Start Simple

This post is part of a series based on a presentation I did to the London VMware User Group on February 25th, 2010 about the reality of Enterprise scale internal cloud platforms. To find other posts in the series, just look for the tag “Bringing the Cloud Down to Earth”.

With all the hype surrounding Cloud, it’s easy to lose your head when planning what your first release is going to offer. Well maybe not you, but other people around you who aren’t as grounded will almost certainly lose theirs. “ZOMG we’ll have vMotion to Amazon and single click clone-to-new-VM for production workloads BOOM! HEADSHOT!!!”. Calm down, Doug. You should always remember Gall’s Law, which in a nutshell says any complex system that works is bound to have evolved from a simple system that worked. Amen to that. It’s also worth remembering that simple does not necessarily mean easy, of course as Einstein said “It can scarcely be denied that the supreme goal of all theory is to make the irreducible basic elements as simple and as few as possible without having to surrender the adequate representation of a single datum of experience.” (ie make it as simple as possible, but no simpler).

Use Case Elimination
But how simple is simple? The correct answer is actually driven by your timeline and resources. You need to figure out what you can reasonably deliver within those constraints, and the easiest way to do that is by getting together a list of use cases, and then taking to them with a hatchet (unless you have unlimited time and resources, in which case sit back and have another caramel soy Latte).
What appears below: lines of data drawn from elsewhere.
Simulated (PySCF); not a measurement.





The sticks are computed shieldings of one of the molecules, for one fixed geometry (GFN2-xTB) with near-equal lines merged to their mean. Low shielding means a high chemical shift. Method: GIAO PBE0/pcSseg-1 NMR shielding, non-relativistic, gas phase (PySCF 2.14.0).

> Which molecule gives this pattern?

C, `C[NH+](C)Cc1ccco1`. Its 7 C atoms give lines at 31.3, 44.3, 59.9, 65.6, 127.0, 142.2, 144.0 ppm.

When compiling your initial list of use cases, make sure you flesh them out in enough detail to justify the final shortened list for the initial release – you’ll likely need to show solid reasoning behind your choices to non-technical people both in and outside of the project. You need to be able to show how much work something like “archive VM” actually entails – what does archive actually mean? Is there a time limit on it? Does it move to another storage tier? How do you bring it back? What happens if the cluster it used to run on doesn’t have capacity for it anymore? Will you allow something that has been off the network for 6 months to just come back on? Do you need an isolated environment where VM’s can be “re-socialised” (patched, AV updates etc etc)? But is the point of the the archive that it needs to be retrieved in exactly the same state as when it was archived? What about Windows machines who are domain members – after what period will their machine account password have expired and broken domain authentication? What did you do with the IP address / DNS entry of the guest when it was archived? What about all the other enterprise systems it may have been registered with when it was alive – do you need to re-register? There are many other questions like these associated with many different use cases – you don’t have to answer them all up front, but you’ll need to figure out the answers to questions like these if you are to implement the feature. And make sure you consider both the forward and reverse scenarios of your use cases. You can’t archive without retrieval, you shouldn’t automate creation without automating deletion, and so on. Remember when SRM first came out and had failover but didn’t have failback? Don’t let that be you.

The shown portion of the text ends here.